Those who refuse to consider an unconventional idea in science are disturbingly similar to those who refused to look through Galileo’s telescope 

When my Harvard colleague Stephen Greenblatt saw my book Extraterrestrial featured on the cover of the Orthodox Jewish magazine Ami, he commented “It is interesting that the Orthodox evidently do not consider their faith threatened by the possibility of other inhabited worlds.” To which I replied: “They appear to be less orthodox than my colleagues in the scientific community.” This was in reference to the pushback that my book received regarding the possibility that the interstellar object ‘Oumuamua might have been manufactured by another civilization.

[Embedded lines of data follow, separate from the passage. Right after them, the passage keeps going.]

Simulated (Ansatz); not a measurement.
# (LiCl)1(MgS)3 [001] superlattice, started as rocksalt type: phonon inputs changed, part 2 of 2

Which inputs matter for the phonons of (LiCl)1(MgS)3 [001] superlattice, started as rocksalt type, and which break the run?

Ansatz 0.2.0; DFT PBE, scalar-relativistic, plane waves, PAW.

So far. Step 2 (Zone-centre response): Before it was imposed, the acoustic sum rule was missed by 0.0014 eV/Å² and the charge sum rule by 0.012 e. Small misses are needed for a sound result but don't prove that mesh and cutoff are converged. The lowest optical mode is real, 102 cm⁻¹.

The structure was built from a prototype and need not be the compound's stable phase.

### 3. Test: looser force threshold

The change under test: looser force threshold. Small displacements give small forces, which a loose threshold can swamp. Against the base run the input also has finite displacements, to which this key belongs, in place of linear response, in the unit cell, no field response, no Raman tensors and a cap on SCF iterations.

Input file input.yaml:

Innovation blossoms in a culture willing to acquire new knowledge rather than being trapped in its past belief system. A mainstream astronomer who worked on rocks in the solar system for decades commented grudgingly: “‘Oumuamua is so strange…. I wish it never existed.” Such a sentiment is not the trademark of an intellectual culture that fosters discovery. In the weeks following the publication of my book I received numerous e-mails from astronomers, some tenured, who confessed that they agree with me but are afraid to speak out because of the potential repercussions to their careers.
Resistance to innovation is not a new phenomenon. When the astronomer Otto Struve suggested in a 1952 paper to search for hot Jupiters—massive, gaseous planets like our own Jupiter orbiting very close to their stars—his proposal was ignored until Didier Queloz and Michel Mayor found 51 Pegasi b. Prior to this discovery, astronomers argued that telescope time should not be “wasted” on this search because a Jupiter-like planet is unlikely to form so close to a sunlike star. Many even doubted whether exoplanets are common in the first place. The fact that this predictive “baby” was born four decades after it was conceived implies that there must be more “babies” that have never born because their existence is still in doubt. Placing blinders on our telescopes keeps us in our comfort zone at the expense of prolonging our ignorance. But reality does not abide by our prejudice; the existence of exoplanets or neighboring civilizations does not depend on whether we search for them.
Finding extraordinary evidence requires a commitment of extraordinary funds. This was true in the successful searches for the Higgs boson or gravitational waves, and it is definitely true in the so-far unsuccessful search for the nature of dark matter. Lack of evidence can be a self-fulfilling prophecy, the result of not investing enough in the search. All four proposals for explaining the anomalies of ‘Oumuamua in the context of a natural origin contemplated objects that we had never seen before in the solar system, including a hydrogen iceberg, a nitrogen iceberg, a tidal disruption fragment or a dust bunny. Therefore, by taking a close-up photograph of an ‘Oumuamua-like object in the future, we will learn something new about the nurseries that give birth to objects that we never imagined before ‘Oumuamua’s discovery. Our scientific knowledge will benefit irrespective of whether these objects are natural or artificial in origin. Only one scenario will maintain our ignorance—that of “business as usual” and lack of interest in ‘Oumuamua’s anomalies.

The culture of ignoring testable ideas because of prejudice coexists comfortably with a more extreme culture that embraces other ideas without requiring any test. The only requirement is for ideas to be popular within a large community that finds them legitimate. There is a benefit to not putting “skin in the game” with notions like the multiverse or the string theory landscape, which cannot be proven wrong by experimental tests and hence offer an ideal backdrop for demonstrating mathematical virtuosity. As the rabbinical saying goes: “The one who wants to lie, keeps the testimony far away.”